LRC Podcast Interview Update

Lew, thanks once again for conducting a great interview. Here is my LRC Podcast update: That eagerly-awaited book, JFK and the Unspeakable: Why He Died and Why It Matters, finally arrived from Amazon. It is everything I anticipated and more. It now ranks as my undisputed choice for the single best volume to explain how that despicable November 22, 1963 coup d’etat in Dallas changed America forever.  Anthony Summers’ classic investigation, Not In Your Lifetime (originally published as Conspiracy), L. Fletcher Prouty’s JFK:  The CIA, Vietnam and the Plot To Assassinate John F. Kennedy, and the works of researcher Peter Dale Scott (especially his The War Conspiracy:  JFK, 9/11, and the Deep Politics of War), should supplement this outstanding book.

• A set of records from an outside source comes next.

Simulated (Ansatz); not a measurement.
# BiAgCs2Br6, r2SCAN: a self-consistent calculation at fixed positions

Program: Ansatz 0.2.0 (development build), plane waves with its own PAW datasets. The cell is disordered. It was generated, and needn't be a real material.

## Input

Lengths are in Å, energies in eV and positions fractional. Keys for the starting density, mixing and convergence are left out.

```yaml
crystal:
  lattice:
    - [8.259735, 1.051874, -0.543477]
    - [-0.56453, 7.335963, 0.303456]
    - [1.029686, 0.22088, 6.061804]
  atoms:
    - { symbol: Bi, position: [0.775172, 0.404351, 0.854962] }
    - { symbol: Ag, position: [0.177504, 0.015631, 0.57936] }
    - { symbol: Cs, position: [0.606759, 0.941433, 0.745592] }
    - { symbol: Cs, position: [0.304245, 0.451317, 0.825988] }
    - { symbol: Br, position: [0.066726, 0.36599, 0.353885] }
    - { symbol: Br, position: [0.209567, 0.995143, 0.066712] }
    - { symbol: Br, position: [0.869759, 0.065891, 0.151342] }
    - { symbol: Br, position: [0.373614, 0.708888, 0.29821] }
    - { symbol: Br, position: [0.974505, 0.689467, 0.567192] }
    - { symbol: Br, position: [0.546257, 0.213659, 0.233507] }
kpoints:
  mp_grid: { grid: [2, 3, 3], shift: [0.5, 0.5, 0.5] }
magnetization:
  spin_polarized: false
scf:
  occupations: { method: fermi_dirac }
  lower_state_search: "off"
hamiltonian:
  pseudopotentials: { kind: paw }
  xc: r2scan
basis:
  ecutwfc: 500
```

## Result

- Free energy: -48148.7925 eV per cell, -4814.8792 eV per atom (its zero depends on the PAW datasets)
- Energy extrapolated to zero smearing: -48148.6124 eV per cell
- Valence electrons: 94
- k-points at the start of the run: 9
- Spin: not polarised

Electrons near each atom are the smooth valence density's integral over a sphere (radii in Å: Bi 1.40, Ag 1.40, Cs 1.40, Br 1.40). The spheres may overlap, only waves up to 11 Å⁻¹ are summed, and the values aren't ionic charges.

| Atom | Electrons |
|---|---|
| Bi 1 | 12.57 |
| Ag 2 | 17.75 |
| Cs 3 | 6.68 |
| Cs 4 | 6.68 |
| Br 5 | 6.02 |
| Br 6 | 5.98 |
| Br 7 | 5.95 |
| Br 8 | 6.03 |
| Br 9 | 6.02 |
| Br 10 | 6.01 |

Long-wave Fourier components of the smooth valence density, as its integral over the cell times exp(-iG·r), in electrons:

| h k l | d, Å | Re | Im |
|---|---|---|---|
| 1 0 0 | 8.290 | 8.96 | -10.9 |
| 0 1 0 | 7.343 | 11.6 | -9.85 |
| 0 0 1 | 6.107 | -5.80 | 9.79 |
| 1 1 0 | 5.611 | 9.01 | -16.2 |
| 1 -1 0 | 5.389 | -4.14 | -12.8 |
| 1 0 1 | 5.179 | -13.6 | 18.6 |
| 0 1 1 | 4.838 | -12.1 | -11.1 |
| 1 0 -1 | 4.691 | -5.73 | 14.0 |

Deceptive presidents and their mainstream media echo chamber have repeatedly lied the American people into wars.  This did not begin with George W. Bush, weapons of mass destruction, and Iraq.  I recommend LRC readers begin their preliminary investigation of this on-going campaign of deceit and disinformation with Phillip Knightley, The First Casualty:  The War Correspondent as Hero and Myth-Maker From the Crimea to Iraq; Thomas E. Mahl, Desperate Deception:  British Covert Operations in the United States, 1939-1944; Walter Karp, The Politics of War: The Story of Two Wars Which Altered Forever the Political Life of  the American Republic, 1890-1920; John Denson, A Century of War: Lincoln, Wilson, and Roosevelt; John Denson, The Costs of War: America’s Pyrrhic Victories; and Robert Stinnett, Day of Deceit: The Truth About FDR and Pearl Harbor.

And finally, here is my Amazon list of books on the history of compulsory government schooling in the United States for concerned students, parents, educators, and the taxpayers who make it all possible.

But if the citizen/reader really wants to know what lies at the core of what plagues our modern educational system (and much of American urban society in general) I highly recommend Edward C. Banfield’s prophetic The Unheavenly City.

Murray Rothbard loved this book.   It featured significantly in his analysis in For A New Liberty.

While Banfield had many brilliant observations on race, crime, and other hot button topics in his book, it was his innovative redefinition of the concept of social class that is most memorable and which has drawn the most controversy.

Banfield carefully defined class membership, not in terms of income status, such as government statistical poverty levels, but in terms of orientation toward the future, or time preference.

The more pronounced one’s “future orientation,” the higher one’s social class.  Multicultural critics of this idea now claim it is “cultural racism” to value or promote “future time orientation.”

Known to economists and other social scientists as “low time-preference,” this is what is called setting goals or encouraging purposeful “middle class values” such as punctuality, thrift, foresight, deferred self-gratification of needs or wants, and self-discipline as opposed to “underclass values” or “high time-preference” behaviors such as improvidence, hedonism, purposelessness, immediate self-gratification of needs or wants, and capricious spontaneity or irresponsibility.

Government schooling has always been about the compulsory “middle-classification” of American youth by the governing elites.

Destructive “underclass” values held by an increasing number of students, regardless of race or ethnocultural background, is the number one crisis in education today.  The progression of this infiltration must be seriously addressed, along with the tax-funded, compulsory nature of schooling.

Banfield (and Rothbard) took up this challenge long ago.  It is time for the rest of society to catch up with them.